When you read this post, Gavin, Jarrod, and I will be on a plane heading to Arkansas to look for somewhere to live. It's still so surreal.... When I say 'Arkansas' or see it on a map, I still can't wrap my mind around the fact that we're moving there. Seriously???
I've had a lot of people asking me lately if I'm really ok with this move. Honestly, I am. I'm in a completely different place with this move than I was when the New York move happened. When Jarrod first brought up the chance to move to Arkansas, I thought he was crazy....didn't want anything to do with it. But, in true Jennifer-fashion, I tend to react quickly before weighing the options and thinking things through. The more we talked about it, the more I looked into it, the more I realized it was the best option for our family, even if it meant we'd be in Arkansas.

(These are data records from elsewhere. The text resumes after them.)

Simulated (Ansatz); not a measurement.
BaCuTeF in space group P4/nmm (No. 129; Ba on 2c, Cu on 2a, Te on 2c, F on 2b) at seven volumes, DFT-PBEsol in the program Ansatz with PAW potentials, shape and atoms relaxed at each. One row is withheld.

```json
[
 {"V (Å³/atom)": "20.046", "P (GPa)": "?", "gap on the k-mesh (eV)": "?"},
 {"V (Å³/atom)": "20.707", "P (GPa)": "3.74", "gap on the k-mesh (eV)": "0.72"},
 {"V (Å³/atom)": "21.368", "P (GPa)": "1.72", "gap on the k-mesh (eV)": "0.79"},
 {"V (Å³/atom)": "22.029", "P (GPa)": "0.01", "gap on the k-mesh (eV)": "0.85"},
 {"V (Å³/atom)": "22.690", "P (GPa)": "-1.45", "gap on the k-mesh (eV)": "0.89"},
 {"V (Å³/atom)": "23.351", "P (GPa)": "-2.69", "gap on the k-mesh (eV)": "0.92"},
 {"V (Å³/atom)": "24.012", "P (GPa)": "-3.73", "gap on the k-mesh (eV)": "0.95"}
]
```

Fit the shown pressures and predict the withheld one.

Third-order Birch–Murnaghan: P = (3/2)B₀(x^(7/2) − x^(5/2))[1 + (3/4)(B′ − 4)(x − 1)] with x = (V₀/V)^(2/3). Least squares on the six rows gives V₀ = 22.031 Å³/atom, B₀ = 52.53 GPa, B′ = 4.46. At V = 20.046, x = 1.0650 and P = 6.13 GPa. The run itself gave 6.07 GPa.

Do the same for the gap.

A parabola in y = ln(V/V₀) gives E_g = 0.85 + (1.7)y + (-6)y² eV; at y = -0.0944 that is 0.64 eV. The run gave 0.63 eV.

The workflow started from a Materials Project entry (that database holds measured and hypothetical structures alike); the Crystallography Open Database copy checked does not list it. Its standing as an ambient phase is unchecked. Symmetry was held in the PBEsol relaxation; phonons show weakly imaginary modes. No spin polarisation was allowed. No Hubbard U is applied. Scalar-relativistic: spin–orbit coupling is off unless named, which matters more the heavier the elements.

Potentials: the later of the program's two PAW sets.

I'm not saying that I'm not sad that we're getting farther from home. I wish we were closer to our families all the time. When I have Tastefully Simple parties and see hosts there with their moms or sisters, I miss mom and Megan so much. When Dad texts me to tell me how good he's doing with this workout and diet, I wish I was there to hug him. I miss seeing Tyler and Briana grow and wish I could be there to help with their homework occasionally like Megan does. (Though something tells me she's probably better at it....I only taught first grade....they're 6th and 7th graders now - probably over my head! Isn't that what Bri told me once? Megan was smarter because she was in college and I only taught first grade!) When I hear stories about Shaw, I wish I could be there walking down the hall....spending lunch with Sara and Tori, doing recess duty with Lindsay. I wish I could be there for the baby get togethers when I hear that Lindsay, Jill and Megan got together. But, our life has taken us on a different journey, and I'm bound and determined to make the most of it!
My family and I have done a fabulous job keeping in touch. This blog is a great way for them to see what we're doing here in NY, and I plan to keep it going in AR. We talk on the phone almost daily, and thanks to Skype, they get to see Gavin quite often. I think we've even done a great job getting to see one another. I think the one of the hardest parts is that some of my friends and I aren't in touch as often as I thought we'd be. I imagined lots of emails, texts, and phone calls, and that hasn't exactly happened. But, again, I think that's a part of growing up and moving away....things change. I know, even if we aren't in touch as often as I'd like, that we'll always be friends no matter what. The distance just makes things a little more difficult.
So, now that this has gotten very long, I'm going to stop. I just wanted to let everyone know how I was feeling. Yes, I miss you all terribly. I think about you all EVERYDAY. In a perfect world, we'd all be closer together again. But, I am ok with Arkansas. I'm actually looking forward to it! I'm so excited to move into a house with a yard that Gavin and I can play in this summer while Shirley runs around. I'm looking forward to being in a neighborhood where we can take walks and get to know other families. I'm anxious to see a different part of the country that we'd otherwise never visit. I know if we hadn't moved here, I never would have experienced the great things Rochester and Upstate NY have to offer and met the great friends I've made here. I'm so excited to see where this move takes our family; it will bring us even closer and make us even stronger.